Speed Reading

How much more do you think you’d be able to learn or accomplish in your life if only you could speed read? I’ve thought about this and have seen multiple videos and read some articles on people who can read 1500 words per minute while the average person reads around 200-250 words per minute. The former speak of how they read a book a day, sometimes multiple, and are able to adjust their reading speeds according to the material they’re reading whether it be non-fiction, fiction, for learning, or for pleasure.

This would be an amazing skill to have. Could you imagine how much quicker you’d be able to learn things and how much easier school would’ve been had you been able to read fifty pages of a novel in twenty minutes? I’d have actually read many of the books I was assigned in class instead of being forced to SparkNote them because I couldn’t read those books and still have time to complete my other assignments.
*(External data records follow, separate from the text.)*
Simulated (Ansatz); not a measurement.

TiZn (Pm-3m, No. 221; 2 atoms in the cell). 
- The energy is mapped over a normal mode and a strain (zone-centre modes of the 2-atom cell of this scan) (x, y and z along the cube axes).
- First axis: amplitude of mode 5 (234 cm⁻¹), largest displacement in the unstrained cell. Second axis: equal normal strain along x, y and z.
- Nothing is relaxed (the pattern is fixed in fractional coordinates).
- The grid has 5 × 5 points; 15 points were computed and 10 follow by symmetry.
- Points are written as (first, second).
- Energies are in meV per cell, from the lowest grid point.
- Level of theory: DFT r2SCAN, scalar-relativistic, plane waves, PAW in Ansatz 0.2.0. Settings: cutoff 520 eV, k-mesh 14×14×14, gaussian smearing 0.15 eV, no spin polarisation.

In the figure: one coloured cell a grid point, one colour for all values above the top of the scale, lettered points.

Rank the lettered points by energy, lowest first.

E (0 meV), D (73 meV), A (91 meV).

Unfortunately, traditional schooling fails students in that it teaches us how to read using “sounding it out” but then never teaches us later on to do away with that tool of learning because it actually holds people back from reading faster. Once you know how to read and what the words are supposed to sound like, you shouldn’t subvocalize anymore, which is saying the word either by mumbling or saying it in your head. If you do this, you can only read 300 words per minute max if you’re moving fast. Once you get rid of subvocalizing and regression (rereading passages because you feel you didn’t read it at all), you’ll pay more attention as your read and be able to move through at a much quicker pace. Schooling teaches you how to read but doesn’t teach much more about reading after that and students suffer because of it. Eventually, you’re expected to read at a collegiate level despite your last reading class being in sixth grade.

I’ve struggled with doing away with both of these things because I feel it’s difficult to actually understand what I’ve read without subvocalizing because I’ve only ever been taught how to read that way. I read the Evelyn Wood Speed Reading book when I was a kid but didn’t keep up with reading using the techniques they provided. It doesn’t help I also need complete silence in order to comprehend what I read. I’ve done more practicing with seeing words and not saying them and it’s a difficult task but I’m still learning. Tracing using my finger helps with avoiding regression but that also takes a lot of practice.

I plan to practice more speed reading because there are so many books I want to read, both fiction and non-fiction, but can’t get through them quick enough. I’m reading more and more now and I’m hoping I can keep up with it but when you read slow, your mind wanders and you get bored. If you read quickly, that doesn’t happen and you remain intrigued. I’ve purchased another book on speed reading and have learned some techniques which I intend to put into practice because I think the sky would be the limit once I could read a thousand words per minute. Seeing as I have an English degree but read like a high schooler, I think I have much more room to improve.